I believe in time and in cherishing every moment I have, because I know that my time on earth is limited.
Ironically, my belief is also something that scares me the most. I fear that I am in a constant race with the clock, and it’s beating me by a mile.
Who put a limit on a time anyways? Who says that x amount of minutes equals y amount of hours or days? I wish life could have an infinite amount of time, where hours just sort of float on without measure. If you think about it, our life is run by time, and I really wish life wasn’t that way. I wish my day could be extended by hours so I can fit in the things I procrastinate. Although I believe in time, I am in no way good at managing it. In fact, my time management stinks. I’m late for almost everything, and I do all my homework at midnight because I figure it won’t take me three hours to do it. Throughout my long seventeen years, however, I’ve realized that there is never enough time.
I never really thought about time or my great time wasting skills until my mom passed away. I don’t regret a lot in life, but one of my biggest regrets is not spending more time with my mom. I took time for granted, and figured I would have a lot more time than I did. Instead of sitting and talking with her, I would go to a friend’s house or stay in my room on my computer or watching television. Little did I realize that time would be my worst enemy in this situation, stabbing me in the back when I least expected it. I thought that time was my best friend, and therefore, would always be there for me. But I was wrong, and now I really wish that I could get all of that time back. Unfortunately, I can’t turn back my clock, because time is permanent, cold and unmoving for everyone, including me.
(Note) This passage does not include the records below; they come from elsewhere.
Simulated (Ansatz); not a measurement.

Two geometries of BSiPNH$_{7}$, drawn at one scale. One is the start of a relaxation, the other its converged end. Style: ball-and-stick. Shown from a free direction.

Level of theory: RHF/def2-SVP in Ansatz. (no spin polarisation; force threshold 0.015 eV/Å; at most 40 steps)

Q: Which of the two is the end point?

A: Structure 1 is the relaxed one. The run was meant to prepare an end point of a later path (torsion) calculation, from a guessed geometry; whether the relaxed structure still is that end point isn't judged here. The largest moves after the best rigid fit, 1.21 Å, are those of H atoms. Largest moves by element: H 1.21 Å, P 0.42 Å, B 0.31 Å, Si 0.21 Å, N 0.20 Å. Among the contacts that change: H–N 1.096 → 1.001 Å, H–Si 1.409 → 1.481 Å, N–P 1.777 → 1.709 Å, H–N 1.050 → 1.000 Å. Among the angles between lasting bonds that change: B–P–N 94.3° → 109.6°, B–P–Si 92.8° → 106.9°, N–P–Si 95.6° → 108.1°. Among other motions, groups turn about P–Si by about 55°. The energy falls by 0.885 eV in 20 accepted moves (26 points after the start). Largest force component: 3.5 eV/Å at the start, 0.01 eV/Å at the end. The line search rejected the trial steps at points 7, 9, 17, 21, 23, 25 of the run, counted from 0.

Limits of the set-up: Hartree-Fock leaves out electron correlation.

Each day, I don’t take life for granted anymore. I live in the moment and live like today is my last. After all, that’s what life is all about, living in the moment and not wasting any time. More importantly, I remember that time can’t go on forever, and no matter how hard I try, time will not extend or rewind itself for me. I have found that time management doesn’t always have to be great because it’s not how long I spend doing something, but what I do with my time that matters. In order to win that long, hard race against time, I need to make the most of life and live every day fully and completely. Some days may seem to go by faster than others, but I know if I make the most of every second, one day it, it will be worth it.